Bad job on literals?

At the last telecon we briefly discussed the issue related to the 
semantics of literals.

Per F2F decision, the literals have three components (unicode string, 
language tag, and a bit). This representation may not be the best. Here 
are several concerns:

(1) Interpretation

It is unclear what the literals represent. It seems that a literal can 
denote

	a) a character string
	b) a word in a natural language
	c) an XML tree
	d) an abstract structure that consists of a string,
            a tag, and a bit.	

Choice d) seems ugly if we think of RDF as a foundation for the SW. If 
we go for a)-c), then the literals become polymorphic... Furthermore, 
defining rules for comparing trees and words seems counterproductive.

(2) Extensibility

The language tags keep evolving. How do we accommodate new language 
encoding schemes gracefully?

The current XML standard may be surpassed. How do we indicate what 
particular XML encoding or canonical form (or maybe a completely 
different graph-like structure) is used?


In short, I think that we might be doing a bad job on literals. I'm 
afraid that additional difficulties may arise in datatyping (e.g., we 
might need to deal with XML trees in lexical spaces of datatypes).

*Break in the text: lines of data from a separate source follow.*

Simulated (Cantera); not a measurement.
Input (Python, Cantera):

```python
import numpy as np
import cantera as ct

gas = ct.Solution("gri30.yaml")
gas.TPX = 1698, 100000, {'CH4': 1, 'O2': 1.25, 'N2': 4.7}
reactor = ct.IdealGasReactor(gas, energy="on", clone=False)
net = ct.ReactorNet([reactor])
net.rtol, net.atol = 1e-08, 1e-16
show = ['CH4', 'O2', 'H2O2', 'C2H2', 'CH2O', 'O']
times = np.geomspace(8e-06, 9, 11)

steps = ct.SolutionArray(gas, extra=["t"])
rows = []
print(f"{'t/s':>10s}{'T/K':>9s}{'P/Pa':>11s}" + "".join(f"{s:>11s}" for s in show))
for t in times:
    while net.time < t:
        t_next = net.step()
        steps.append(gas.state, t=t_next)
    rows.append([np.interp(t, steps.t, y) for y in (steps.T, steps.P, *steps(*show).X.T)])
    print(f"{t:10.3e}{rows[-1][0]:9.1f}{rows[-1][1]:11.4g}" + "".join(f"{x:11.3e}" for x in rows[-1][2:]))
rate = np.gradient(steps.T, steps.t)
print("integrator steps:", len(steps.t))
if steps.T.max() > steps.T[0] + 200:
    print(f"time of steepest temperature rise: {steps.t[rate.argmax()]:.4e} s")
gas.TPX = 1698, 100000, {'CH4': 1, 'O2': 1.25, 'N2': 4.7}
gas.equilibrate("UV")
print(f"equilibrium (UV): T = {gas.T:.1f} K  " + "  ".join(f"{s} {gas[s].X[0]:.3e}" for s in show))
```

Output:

BTW, did TimBL and DanC, the original issue raisers, finally take a 
position to the F2F decision (comp. [1])? Unfortunately, I missed that 
F2F. A cleaner solution might be/have been to leave literals as strings 
and to use bNodes with special properties for representing words and XML 
structures.

Sergey

[1] http://lists.w3.org/Archives/Public/w3c-rdfcore-wg/2002Apr/0410.html

Received on Tuesday, 21 May 2002 10:34:31 UTC